Remebering Andy

My good friend, mentor and adviser, Andy passed away last week. He fought a long and courageous battle with an illness that many a lesser person would have surrendered to years ago. But it is not for his intrepid steadfastness that I will remember him. Or for his storied background as a combat pilot or competitive triathlete. Rather it is for an even rarer commodity in the modern world, his towering integrity.

I met Andy as my executive coach some ten years ago. Little did I know then that he was introducing me to a future vocation that would provide me with deep and abiding satisfaction. For that I am eternally grateful.

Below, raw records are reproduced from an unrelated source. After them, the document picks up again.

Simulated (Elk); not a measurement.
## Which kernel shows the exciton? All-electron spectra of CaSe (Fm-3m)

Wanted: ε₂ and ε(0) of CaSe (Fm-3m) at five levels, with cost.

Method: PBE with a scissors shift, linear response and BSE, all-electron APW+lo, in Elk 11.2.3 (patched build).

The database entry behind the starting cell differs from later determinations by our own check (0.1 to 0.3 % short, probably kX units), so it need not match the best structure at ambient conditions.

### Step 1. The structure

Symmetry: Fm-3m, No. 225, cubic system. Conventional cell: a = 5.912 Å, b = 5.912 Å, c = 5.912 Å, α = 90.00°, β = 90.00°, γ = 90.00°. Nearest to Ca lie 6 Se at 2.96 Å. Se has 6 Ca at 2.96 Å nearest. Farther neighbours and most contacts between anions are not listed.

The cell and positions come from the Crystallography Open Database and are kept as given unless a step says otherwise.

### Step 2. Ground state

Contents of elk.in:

But more, he embedded in me an appreciation for the liberating power of integrity. Not in the “think about it 30 seconds” way most people devote to the subject. Instead he discussed it as a scientific truth, an inalienable law of the universe that can not be countermanded by anyone for any reason. He liked to say that the only reason that a wheel can spin on its axle freely is that it is in “perfect integrity.” To lose such integrity is to spin apart in a disintegrating disaster. The type of disaster that takes down companies such as Enron, Lehman, and people like Tiger and Roethlisberger.

He led his life as a model of integrity. He was the consummate truth-teller, who would gently (or not), advise those of us fortunate enough to know him when we may be straying off course. He always spun true.

Thank you, Andy, for your enduring legacy and inspiring integrity. I will miss you.